By Taylor Luck - Mar 27,2014 - Last updated at Mar 27,2014

AMMAN — The defence team for extremist cleric Abu Qatada on Thursday requested a delay in proceedings from the State Security Court, citing a lack of funds to produce expert witnesses for their client.

In a session on Thursday, defence attorney Ghazi Thneibat requested a two-week stay in court proceedings in order to produce expert witnesses for his client Mahmoud Othman, known Abu Qatada, who faces terrorism charges. 

“We currently do not have the funds to provide and register expert witnesses who are vital to my client’s defence, and to protest these charges,” Thneibat told the state prosecutor, and later The Jordan Times.
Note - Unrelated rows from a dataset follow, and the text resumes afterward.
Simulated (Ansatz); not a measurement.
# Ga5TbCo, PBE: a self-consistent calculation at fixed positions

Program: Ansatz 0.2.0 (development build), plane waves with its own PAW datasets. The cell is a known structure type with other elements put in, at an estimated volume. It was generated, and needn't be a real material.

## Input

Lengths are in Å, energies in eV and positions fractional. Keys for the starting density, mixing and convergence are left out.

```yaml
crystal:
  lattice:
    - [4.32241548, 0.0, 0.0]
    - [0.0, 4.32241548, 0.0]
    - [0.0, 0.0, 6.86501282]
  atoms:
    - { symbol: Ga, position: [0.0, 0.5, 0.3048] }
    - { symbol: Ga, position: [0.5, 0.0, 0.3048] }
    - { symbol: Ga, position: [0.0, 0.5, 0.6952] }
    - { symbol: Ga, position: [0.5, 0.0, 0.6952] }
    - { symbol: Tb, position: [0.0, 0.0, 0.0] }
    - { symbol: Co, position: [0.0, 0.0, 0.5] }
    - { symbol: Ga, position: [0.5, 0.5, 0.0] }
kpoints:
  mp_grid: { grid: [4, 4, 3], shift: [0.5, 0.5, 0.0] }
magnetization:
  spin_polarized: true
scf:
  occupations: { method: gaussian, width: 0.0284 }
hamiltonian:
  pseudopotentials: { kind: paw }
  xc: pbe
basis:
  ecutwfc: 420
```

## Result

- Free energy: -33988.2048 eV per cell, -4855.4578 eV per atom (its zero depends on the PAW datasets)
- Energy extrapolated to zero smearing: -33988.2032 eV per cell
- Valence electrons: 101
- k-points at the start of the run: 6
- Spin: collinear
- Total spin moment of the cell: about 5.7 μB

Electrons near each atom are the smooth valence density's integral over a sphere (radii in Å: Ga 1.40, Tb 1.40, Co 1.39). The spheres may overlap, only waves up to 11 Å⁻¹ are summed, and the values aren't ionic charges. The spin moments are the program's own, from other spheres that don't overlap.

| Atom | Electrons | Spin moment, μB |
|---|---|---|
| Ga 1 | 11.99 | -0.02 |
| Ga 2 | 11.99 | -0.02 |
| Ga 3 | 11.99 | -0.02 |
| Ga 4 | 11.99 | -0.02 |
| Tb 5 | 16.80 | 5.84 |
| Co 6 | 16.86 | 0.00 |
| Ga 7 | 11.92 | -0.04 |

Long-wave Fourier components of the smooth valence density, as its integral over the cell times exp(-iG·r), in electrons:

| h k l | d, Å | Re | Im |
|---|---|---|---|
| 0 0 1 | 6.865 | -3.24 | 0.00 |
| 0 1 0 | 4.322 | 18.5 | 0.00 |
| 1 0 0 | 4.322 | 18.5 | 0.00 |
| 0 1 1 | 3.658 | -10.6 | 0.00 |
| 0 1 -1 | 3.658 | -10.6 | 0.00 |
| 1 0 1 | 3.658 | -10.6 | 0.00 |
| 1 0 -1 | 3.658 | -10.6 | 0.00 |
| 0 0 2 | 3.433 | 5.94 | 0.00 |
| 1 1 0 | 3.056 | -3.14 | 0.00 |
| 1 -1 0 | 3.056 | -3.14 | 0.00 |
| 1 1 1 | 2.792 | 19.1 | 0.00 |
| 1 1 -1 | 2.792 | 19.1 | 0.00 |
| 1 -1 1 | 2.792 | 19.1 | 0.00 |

“We simply cannot proceed under the current circumstances.”

The court granted Thneibat a two-week period to produce the witnesses, calling for the trial to resume on April 10. 

Thursday was to mark the opening of defence witness testimonies in the five-month-old case. 

According to Thneibat, the cleric’s legal team aims to produce a telecommunications technology expert, and translate dozens of pages of phone transcripts and court papers from Othman’s previous trial in Britain in order to disprove claims that he had conversations with multiple individuals regarding carrying out terrorist attacks in Jordan.

Thneibat claimed that the translation and authentication of British court documents is set to cost the legal team JD8,000 alone — a sum he says his client does not currently possess.

Meanwhile, Abu Qatada claimed that a fear of “arrest” and persecution in Jordan drove him to request political asylum in Britain and avoid returning to his adopted homeland.

In his first public statements on his life in Britain, Othman told the court that after a period of travelling through Malaysia and Pakistan, he opted to request political asylum in Britain in 1993 rather than return to Jordan, where he would be later be tried in absentia for plotting alleged terror attacks.

“I travelled to Malaysia at the beginning of the 1990s and then on to Pakistan where I served as a teacher at the university of applied technology for a brief period,” Othman told the court prosecutor. 

“At the time, many of those returning from Pakistan to Jordan were being arrested, which frightened me... I then went to Britain to request political asylum.”

The often animated and charismatic Othman remained calm and quiet as he carefully responded to the prosecutor’s inquiries, refraining from making political statements or commentating on the growing rift between jihadist groups in Syria as in previous sessions.

The West Bank-born cleric faces a life sentence with hard labour for his alleged role in plotting a series of attacks in Amman, including on the American School and a former intelligence chief. 

The British government deported Abu Qatada, a Jordanian national and an influential scholar within the hard-line Salafist movement, to Jordan in August 2013 despite concerns by an EU human rights court that he might face torture or fail to receive a fair trial.

Despite entering a brief hunger strike in protest over access to wider prison facilities, the cleric has largely been “treated well” during his detention and has not suffered duress or torture, according to Othman’s family and his defence attorney.